All about the tax-free first home savings account (FHSA)

In its 2022 Federal Budget, the Canadian Government introduced the Tax-Free First Home Savings Account (FHSA), a new registered savings plan designed to help Canadians save for their first home.

The Canadian government is expected to make the FHSA available after April 1, 2023, but full details have yet to be provided. Complete rules and start dates are subject to change.

What is an FHSA?

A new registered account that allows prospective first-time home buyers to save for a down payment  on a tax-free basis. FHSA contributions would be tax-deductible (like an RRSP), and withdrawals to purchase a first home would be non-taxable (like a TFSA).

The FHSA allows account holders to contribute up to $8,000 annually to a lifetime maximum of $40,000.

Interested in other types of registered accounts? Find out more in
Investing account types explained

Who is eligible to open an FHSA?

You can open an FHSA if you are:

  • a Canadian resident
  • at least 18 years old
  • a first-time homebuyer*

*You are considered a first-time homebuyer if you or your spouse/common-law partner did not own the home that you lived in in the year you open an FHSA or the preceding four calendar years.

FHSA contribution limits

You are allowed to contribute up to $40,000 over your lifetime to an FHSA and up to $8,000 in any calendar year. 

Like with an RRSP, your annual FHSA contributions can be claimed as an income tax deduction for contributions made in that year. However, unlike an RRSP, your FHSA contributions made during the first 60 days of the calendar year cannot be used for tax deductions for the previous year. Unused contribution room can carry forward to the following year up to a maximum of $8,000.

Just like with other registered plans, you can have more than one FHSA, but the total combined amount you can contribute to all your accounts cannot exceed your annual and lifetime FHSA contribution limits.

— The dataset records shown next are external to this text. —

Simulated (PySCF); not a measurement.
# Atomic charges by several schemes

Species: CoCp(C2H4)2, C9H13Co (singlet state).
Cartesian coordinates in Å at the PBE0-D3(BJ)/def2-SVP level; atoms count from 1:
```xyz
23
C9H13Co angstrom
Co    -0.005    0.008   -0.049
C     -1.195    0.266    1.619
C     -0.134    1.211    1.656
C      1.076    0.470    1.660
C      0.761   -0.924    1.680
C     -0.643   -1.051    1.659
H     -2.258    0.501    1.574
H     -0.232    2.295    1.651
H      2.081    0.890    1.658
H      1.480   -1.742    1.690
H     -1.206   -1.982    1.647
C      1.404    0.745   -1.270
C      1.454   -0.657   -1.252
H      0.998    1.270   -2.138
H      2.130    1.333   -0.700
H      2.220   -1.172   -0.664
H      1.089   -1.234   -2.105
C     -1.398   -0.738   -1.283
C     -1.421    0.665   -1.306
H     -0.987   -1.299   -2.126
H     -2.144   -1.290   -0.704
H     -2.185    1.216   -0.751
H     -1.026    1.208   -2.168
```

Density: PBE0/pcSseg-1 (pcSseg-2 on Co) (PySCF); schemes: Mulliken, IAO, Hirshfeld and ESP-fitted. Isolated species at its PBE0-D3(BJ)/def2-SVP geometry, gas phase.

Like TFSAs and RRSPs, a tax on overcontributions to an FHSA would apply for each month (or part-month) that the account is over the limit. The tax applies at the rate of 1% of the highest amount of the excess that existed in that month. 

FHSA withdrawal rules

If you use your FHSA savings to buy a home, a withdrawal from your FHSA will not be taxable. To qualify, your withdrawal must meet the following conditions:

  • You must be a first-time homebuyer
  • You must be a Canadian resident
  • You must have a written agreement to buy or build a qualifying home (located in Canada) before October 1 of the year following the year of withdrawal
  • Your new home must be your principal place of residence within one year of buying/building it

Once you’ve made a non-taxable withdrawal from your FHSA to purchase a home, you must close your FHSA within a year from that date, and would not be eligible to open another FHSA.

If you take funds from your FHSA as a non-qualifying withdrawal, you must include the amount in income for the year of the withdrawal and tax will be withheld (much like a withdrawal from your RRSP).

What if I don’t use my FHSA to buy a home?

You must use the funds in your FHSA to purchase a first home within 15 years of opening the plan, or by the end of the year you turn 71.

If you don't use your FHSA to buy a home, you can transfer the funds to an RRSP or RRIF account. The transfer would not impact your RRSP’s available contribution room.

You can also simply withdraw the funds from your FHSA, but the amount would be subject to withholding tax and be included as income on your tax return.

How does an FHSA differ from the Home Buyers’ Plan?

Currently, the Home Buyers’ Plan (HBP) allows first-time homebuyers to withdraw up to $35,000 tax-free from their RRSP to purchase or build a new home. However, you must pay that money back to your RRSP within 15 years. In an FHSA, you are not required to pay back the funds withdrawn toward the purchase of a qualifying home.

At this time, the HBP is still available, allowing you to make use of both FHSA withdrawals and HBP withdrawals toward a qualifying home purchase.